Pushing into it, I find it to be mostly broken shards of some previous sheet ice.  I make three attempts, each coming to a bogged down halt...more like being stuck in mud than running into anything hard.  It seems a good time to turn around and explore upriver.  I stop to write.  I finish writing and decide to try one more time along the left shore. The jam is tons of small pieces, window glass thick and mostly dinner plate sized.  But, the jam is two or more feet thick with it.  It is like paddling through a giant glass of crushed ice...it even makes the same sound. 
But, the shore route goes through to the first fork.  To the left is the inside passage to the sea.  It has another bank to bank jam.  To the right is the river route to the Connecticut River, and it is open.  I flush a dozen buffleheads, which is pretty much the wildlife report for the day.

I reach the river and confirm that there is a secondary way out, and I confirm that the wind is pretty strong out in the open.  So, I return, push my way back through the jam, and continue upstream.

The river is open for a good stretch with a easy jam to push through at the highway bridge.  Beyond that, there is long ledge of ice on the east shore that is of no issue to me with most of the river open.  I get within a quarter mile of the big boulder marsh before the ice covers the entire width.  I could push on, but there is no open water to push on to.  So, it is time to return.

Monday, January 25, 2016

Ice Paddling

It is a short trip.  I put in at Foote Bridge, walking softly and sliding the canoe over the snow, and then over the tilted apron of ice that extended out over and into the water.  And when the ice wouldn't hold my weight, I put one knee on the seat of the canoe and pushed off with my other foot, pushing off of whatever it could find until the canoe began to slide into the clear and cold winter waters.

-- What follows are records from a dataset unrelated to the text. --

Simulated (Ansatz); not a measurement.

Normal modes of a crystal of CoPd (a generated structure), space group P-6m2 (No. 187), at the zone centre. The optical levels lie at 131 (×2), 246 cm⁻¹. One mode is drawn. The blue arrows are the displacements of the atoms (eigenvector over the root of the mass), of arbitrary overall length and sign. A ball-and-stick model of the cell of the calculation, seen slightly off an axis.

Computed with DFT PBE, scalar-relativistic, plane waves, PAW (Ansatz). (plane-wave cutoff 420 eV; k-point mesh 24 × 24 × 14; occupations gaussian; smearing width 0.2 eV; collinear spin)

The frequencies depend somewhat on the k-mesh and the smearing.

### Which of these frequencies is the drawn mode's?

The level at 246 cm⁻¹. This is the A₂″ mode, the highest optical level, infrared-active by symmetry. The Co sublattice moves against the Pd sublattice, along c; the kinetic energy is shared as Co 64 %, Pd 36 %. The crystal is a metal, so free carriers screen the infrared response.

It is calm and the sky clear.  The forest and marsh are blanketed with new snow that fell a couple days back in a very windy storm that kept all canoes off of the water.  As I paddle down towards the sea, I pass through thin night ice, ice that is barely stiffer than the water it sits on, crushing and dispersing easily with each stroke of the paddle, slowing the canoe not a bit.  But, when I get to the well submerged gravel flats, the ice thickens.  Here, the river spreads out wide and shallow and without much of a current, thicker ice has formed and collected with the changing of the tides.  I push through and over it using my old Sawyer club paddle as a pole when the ice is thick enough to hold.  It is a matter of linking open pools and finding the weakest ice.  It is not quiet, the canoe focusing the sound of breaking ice in my direction.


I get some open water near the stone arch bridge and I hope that it will continue when I pass under and enter the open marsh land.  But, it does not.  In fact, the river is more frozen over with a uniform layer of ice that runs about 3/16 of an inch.  I can paddle through it, but there is no end to it in sight and I figure it will go that way to one of the big bends, which are another half mile.  I turn back and take my time, retracing the same channels that I've opened up, and just enjoying the contrast of snow and ice and marsh and winter forest on a calm and sunny day.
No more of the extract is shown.